Question

Nitrogen gas is filled in an insulated container. If $\alpha$ fraction of moles dissociates without the exchange of any energy, then the fractional change in its temperature is:

Answer 1

Hint: Use the formula for internal energy. Find the internal energy of nitrogen before dissociation and after dissociation. Using the formula for total internal energy before dissociation finds the temperature before dissociation and using the formula for total internal energy after dissociation to find temperature after dissociation. Subtract both the temperatures and divide them by initial temperature. This will give a fractional change in temperature.

Formula used:
$E=n{ C }_{ V }T$

Complete step-by-step solution:
Let the initial temperature of Nitrogen gas be ${ T }_{ 1 }$
The number of moles of ${ N }_{ 2 }$ is n
Internal energy is given by,
$E=n{ C }_{ V }T$ …(1)
Nitrogen ${ N }_{ 2 }$ is a diatomic molecule. Hence, its ${ C }_{ V }$ is $\dfrac { 5R }{ 2 }$
Substituting values in the equation. (1) we get,
$E={n}_{1}\dfrac { 5R }{ 2 } { T }_{ 1 }$
Then, Nitrogen ${ N }_{ 2 }$ dissociates to 2N
Therefore, number of moles of N = 0
After dissociation by $\alpha$ fraction,
Number of moles of ${ N }_{ 2 }$= n(1-$\alpha$)
Number of moles of N=2n $\alpha$
Let the temperature after dissociation be ${ T }_{ 2 }$
N is a monatomic molecule. Hence, its ${ C }_{ V }$ is $\dfrac { 3R }{ 2 }$
Substituting values in equation.(1) we get,
$E={n}_{2}\dfrac { 3R }{ 2 } { T }_{ 2 }$
Therefore, total internal energy (E)= Internal energy of ${ N }_{ 2 }$+ Internal energy of N
Substituting the values we get,
$E=n\left( 1-\alpha \right) \times \dfrac { 5R }{ 2 } \times { T }_{ 2 }+2n\alpha \times \dfrac { 3R }{ 2 } \times { T }_{ 2 }$
After simplifying the above equation we get,
${ T }_{ 2 }=\dfrac { 2E }{ nR\left[ 5+\alpha \right] }$
Similarly, ${ T }_{ 1 }$ can be calculated by substituting the value of n before dissociation,
$\therefore { T }_{ 1 }=\dfrac { 2E }{ 5nR }$
Fractional change in temperature is given by,
$\dfrac { { T }_{ 2 }-{ T }_{ 1 } }{ { T }_{ 1 } }$
$\therefore$ Fractional change= $\dfrac { \dfrac { 2E }{ Rn\left( 5+\alpha \right) } -\dfrac { 2E }{ 5nR } }{ \dfrac { 2E }{ 5nR } }$
$\therefore$ Fractional change=$\dfrac { \dfrac { 1 }{ \left( 5+\alpha \right) } -\dfrac { 1 }{ 5 } }{ \dfrac { 1 }{ 5 } }$
$\therefore$ Fractional change=$\dfrac { -\alpha }{ 5+\alpha }$
Therefore, the fractional change in temperature is $\dfrac { -\alpha }{ 5+\alpha }$.

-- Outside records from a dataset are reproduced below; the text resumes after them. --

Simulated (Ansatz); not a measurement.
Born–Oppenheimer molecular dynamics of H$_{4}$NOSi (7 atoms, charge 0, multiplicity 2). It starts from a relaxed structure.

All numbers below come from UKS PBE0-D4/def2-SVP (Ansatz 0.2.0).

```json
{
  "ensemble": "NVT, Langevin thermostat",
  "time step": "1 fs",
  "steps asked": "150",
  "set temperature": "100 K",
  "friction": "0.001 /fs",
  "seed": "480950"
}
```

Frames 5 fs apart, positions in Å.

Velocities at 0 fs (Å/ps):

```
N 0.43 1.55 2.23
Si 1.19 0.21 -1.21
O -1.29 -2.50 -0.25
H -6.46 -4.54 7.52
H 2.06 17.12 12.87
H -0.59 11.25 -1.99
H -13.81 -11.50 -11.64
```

Note: Be careful while writing the specific heat of molecules. Monoatomic moles have specific heat as $\dfrac { 3R }{ 2 }$, diatomic molecules have $\dfrac { 5R }{ 2 }$, it is $\dfrac { 6R }{ 2 }$ for angular triatomic molecules and $\dfrac { 7R }{ 2 }$ for linear triatomic molecules. The numerator value of these specific heats implies the degree of freedom. Such as a monatomic molecule has 3 degrees of freedom, a diatomic molecule has 5 and, etc.